Olympus’s latest ruggedized camera is an odd duck. Actually, it’s more like a platypus—a crazy mashup of ideas that somehow works. Let’s start with the name: The Stylus Tough TG-Tracker. That sounds like something you’d name a pickup, which is fitting, because this thing is about as tough as a truck.

If you’re the type of person who can use a harpoon gun, drinks large quantities of Red Bull, or owns a pair of crampons, this is the camera for your go-bag. Olympus designed it to be a go-anywhere, shoot-anything action camera. It’s like a Ricoh WG-M2 with better onboard instruments.

Beyond the name and optional green accents, the weirdness continues with a lens mounted on the side. It’s right under a light that puts out 60 lumens for a full minute and 30 lumens for 30 minutes—great for underwater photography or catching your midnight run down the mountain. The lens placement, combined with a 1.5-inch LCD screen that flips open and a pistol-grip attachment, make this rig well suited to capturing video of your extreme adventures. Think of it as a small camcorder with solid specs.

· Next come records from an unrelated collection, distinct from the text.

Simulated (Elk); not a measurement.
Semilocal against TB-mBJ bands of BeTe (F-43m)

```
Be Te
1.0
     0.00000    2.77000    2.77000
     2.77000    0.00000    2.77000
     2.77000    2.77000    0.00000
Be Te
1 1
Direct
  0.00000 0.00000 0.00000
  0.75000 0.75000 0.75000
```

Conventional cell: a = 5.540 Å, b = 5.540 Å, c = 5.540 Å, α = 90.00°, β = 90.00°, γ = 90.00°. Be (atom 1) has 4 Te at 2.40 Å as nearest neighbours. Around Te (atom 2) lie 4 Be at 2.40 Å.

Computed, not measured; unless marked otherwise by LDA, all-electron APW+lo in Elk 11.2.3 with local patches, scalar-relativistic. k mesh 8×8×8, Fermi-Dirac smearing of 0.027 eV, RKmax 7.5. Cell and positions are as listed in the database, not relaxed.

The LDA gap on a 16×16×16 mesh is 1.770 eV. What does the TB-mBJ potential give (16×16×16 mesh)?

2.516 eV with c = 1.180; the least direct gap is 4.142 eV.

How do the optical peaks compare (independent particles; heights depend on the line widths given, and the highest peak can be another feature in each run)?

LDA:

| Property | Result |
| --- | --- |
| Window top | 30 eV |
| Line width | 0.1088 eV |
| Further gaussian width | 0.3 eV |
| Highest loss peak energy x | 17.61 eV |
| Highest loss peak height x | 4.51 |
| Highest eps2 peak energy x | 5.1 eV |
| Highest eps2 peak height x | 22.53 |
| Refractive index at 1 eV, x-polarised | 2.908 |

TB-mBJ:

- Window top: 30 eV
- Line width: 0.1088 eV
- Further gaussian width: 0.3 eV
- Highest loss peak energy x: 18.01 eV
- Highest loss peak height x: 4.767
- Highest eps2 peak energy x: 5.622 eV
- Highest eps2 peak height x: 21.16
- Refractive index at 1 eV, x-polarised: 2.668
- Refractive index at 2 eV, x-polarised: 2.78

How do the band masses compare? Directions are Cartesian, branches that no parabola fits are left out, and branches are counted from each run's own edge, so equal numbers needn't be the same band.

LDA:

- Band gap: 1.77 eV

How solid? The pocketable TG-Tracker records 4K video at 30fps and 720p video at up to 120fps. For stills, a modest 8-megapixel resolution maintains reasonable pixel density on the 1/2.3-inch CMOS sensor. The 14mm/F2.0 lens captures an insane 204-degree field of view, which means the optics are wide enough to see a bit behind you. Finally, a camera that lets you capture Trent flipping you off in sharp detail after you’ve zipped past him on your dogsled.

Those are exactly the sorts of things Olympus imagines people shooting, so it protected the TG-Tracker with a freezeproof/waterproof/drop-proof frame and packed it with sensors galore. GPS, a compass, a barometer, an accelerometer, and a temperature gauge are all covered. You can use them all as standalone instruments, or pull off cool tricks like start recording once you’ve hit a specific speed or altitude. The camera ties all that data to your clips, and Olympus’s mobile app lets you navigate your footage on a map interface.

As good as it is on land, the TG-Tracker should be even more useful underwater. You can take it down 100 feet without a problem, and all those sensors tell the camera when it’s submerged. Olympus says the TG automatically adjusts the white-balance and exposure underwater, and it’ll keep foreground and background objects visible even when the headlight is on. Just don’t expect it to capture that shark sneaking up behind you: The field of view drops to 94 degrees when you’re underwater, and to 84 degrees if you’re using the 5-axis digital camera stabilization.

If this sounds like a great rig for your next adventure, you’ll be psyched to know that it should be here in time for summer vacation. The TG-Tracker ships next month for $350. That price includes a pistol grip, an underwater lens protector, and a selfie-mirror so you can shred El Colorado on a monoski while chugging Mountain Dew and post the evidence to Insta.